FIG. 3 is a partial side elevational view showing particularly the motor housing and impeller housing interfitted together, the exhaust port, upper bulkhead member and impeller.

FIG. 4 is a top cross-sectional view of the impeller housing taken along lines 4--4 of FIG. 1 and looking in the direction of the arrows showing particularly the intake port and the lower bulkhead members.

FIG. 5 is a front cross-sectional view of a second embodiment of the present invention taken along lines 5--5 and looking in the direction of the arrows of FIG. 6 showing particularly the motor housing and the impeller housing interfitted together, the motor contained within the motor housing, and the impeller and drive shaft, upper and lower bulkhead members, upper and lower chambers, and the exhaust and intake ports contained within the impeller housing.

FIG. 6 is a side elevational view of the second embodiment of the invention, showing particularly the motor and impeller housings interfitted together, the intake and exhaust ports, the upper and lower bulkhead members, and the impeller contained within the impeller housing.

FIG. 7 is a top cross-sectional view of the impeller housing taken along lines 7--7 of FIG. 5 and looking in the direction of the arrows, showing particularly the upper bulkhead member, the horizontal separator plate, the aperture in the horizontal separator plate, the impeller cavity, the exhaust air passageway and the exhaust port.

FIG. 8 is a bottom cross-sectional view of the impeller taken along lines 8--8 of FIG. 5 and looking in the direction of the arrows showing particularly the impeller vanes and the drive shaft affixed at the center thereof.

FIG. 9 is a top cross-sectional view of the impeller housing taken along lines 9--9 and looking in the direction of the arrows of FIG. 5 showing particularly the lower chamber, lower bulkhead members, and the intake port.

While this invention is susceptible of embodiment in many different forms, there are shown in the drawings and will herein be described in detail, two specific embodiments, with the understanding that the present disclosure is to be considered as an exemplification of the principles of the invention and is not intended to limit the invention to the embodiments illustrated.

A preferred embodiment of the invention is shown in FIG. 1 where the portable air pump apparatus 10 consists of motor housing 12 and impeller housing 13 air tightly mated together. Intake port 17 and exhaust port 16 are shown at opposite ends of impeller housing 13. Affixed at intake port 17 and exhaust port 16 are nozzle attachment means 17a and 16a respectively. Shown as being contained within motor housing 12, is motor 21 whose drive shaft 22 emanates from the motor housing 12 and protrudes into the impeller housing 13. Impeller 23 is shown operably affixed to drive shaft 22 and partially surrounded by upper bulkhead member 20.
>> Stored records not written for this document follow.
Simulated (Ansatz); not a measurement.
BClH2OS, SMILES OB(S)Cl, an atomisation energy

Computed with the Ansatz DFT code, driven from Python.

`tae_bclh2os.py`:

Impeller 23 consists of an axial inlet opening 27 opening downwardly from the drive shaft 22, an upper impeller back plate 24, a lower impeller face plate 26, and a plurality of impeller vanes 25 positioned between back plate 24 and face plate 26 around the periphery thereof.

The horizontal separator plate 18 containing horizontal separator plate aperture 18a formed therethrough, serves to separate upper chamber 15 from lower chamber 14. Furthermore, upper bulkhead member 20 partially surrounding impeller 23 serves to define impeller cavity 15a included as part of upper chamber 15. As shown in FIG. 1, the top edge of upper bulkhead member 20 sealably contacts the lower horizontal surface 29 of motor housing 12 when motor housing 12 and impeller housing 13 are air tightly fitted together. Below horizontal separator plate 18 is shown lower chamber 14. Though not shown, lower bulkhead member 19 is firmly affixed to the bottom surface of horizontal separator plate 18 at its top edge, and affixed to the bottom surface of impeller housing 13 at its bottom edge. As shown, in FIG. 2, horizontal separator plate aperture 18a is positioned proximately below central axial inlet opening 27 of impeller 23.

When rotation is supplied by the motor 21 to the impeller 23, air is drawn in through intake port 17 as shown by arrow A of FIGS. 1 and 2, directed along lower bulkhead member 19 toward the axial inlet opening of impeller 23 and through horizontal separator plate aperture 18a as shown by arrow B, and into impeller cavity 15a. Rotating impeller 23 then causes the air flow to be directed tangentially away from the rotating impeller vanes 25 into the remainder of upper chamber 15 and subsequently through exhaust port 16 as shown by air flow arrow C.

A cross-sectional view taken along line 2--2 and looking in the direction of the arrows of FIG. 1 of the impeller housing 13 is shown in FIG. 2. Upper bulkhead member 20 is shown partially surrounding impeller 23 thereby defining impeller cavity 15a. Horizontal separator plate 18 and upper bulkhead member 20 perpendicular thereto, define upper chamber 15. Also shown in FIG. 2 is a portion of lower chamber 14 containing lower bulkhead members 19 and 19a. In FIG. 2, lower chamber 14 and particularly lower bulkhead members 19 and 19a are partially visible through horizontal separator plate aperture 18a. In addition, also shown are bulkhead support 30 and intake port 17 and exhaust port 16 which are diametrically opposed to one another and have affixed to them nozzle attachment means 17a and 16a, respectively.

Rotation of impeller 23 in the direction shown by the arrow D in FIG. 2, results in air being drawn in through intake port 17 in lower chamber 14. The air flow is then directed as shown in air flow arrow B by the lower bulkhead members 19 and 19a towards horizontal separater plate aperture 18a and up into axial inlet opening 27 of impeller 23 and impeller cavity 15a of upper chamber 15. As shown by air flow arrow C, rotating impeller 23 subsequently discharges the air flow into the remainder of upper chamber 15, namely, exhaust air flow passageway 15b where it is concentrated and directed out through exhaust port 16.

A partial side elevational view is shown in FIG. 3 of motor housing 12 and impeller housing 13 sealably fitted together. Also visible through exhaust port 16, are upper bulkhead member 20 and impeller 23.

Yet, another cross-sectional view of impeller housing 13, taken through line 4--4 of FIG. 1 is shown in FIG. 4. Intake port 17 is shown as are lower bulkhead members 19 and 19a within lower chamber 14. Also shown is optional nozzle attachment means 17a. As shown by air flow arrow A, rotation of impeller 23 shown in FIG. 1 and FIG. 2 causes air to be drawn in through intake port 17 and directed through the center of lower chamber 14 and up to impeller cavity 15a passing through horizontal separator plate 18a.

Though not shown in the drawings, a nozzle may be affixed at either the intake or exhaust port nozzle attachment means 16a or 17a depending on whether inflation or suction is desired so as to further concentrate said air flow.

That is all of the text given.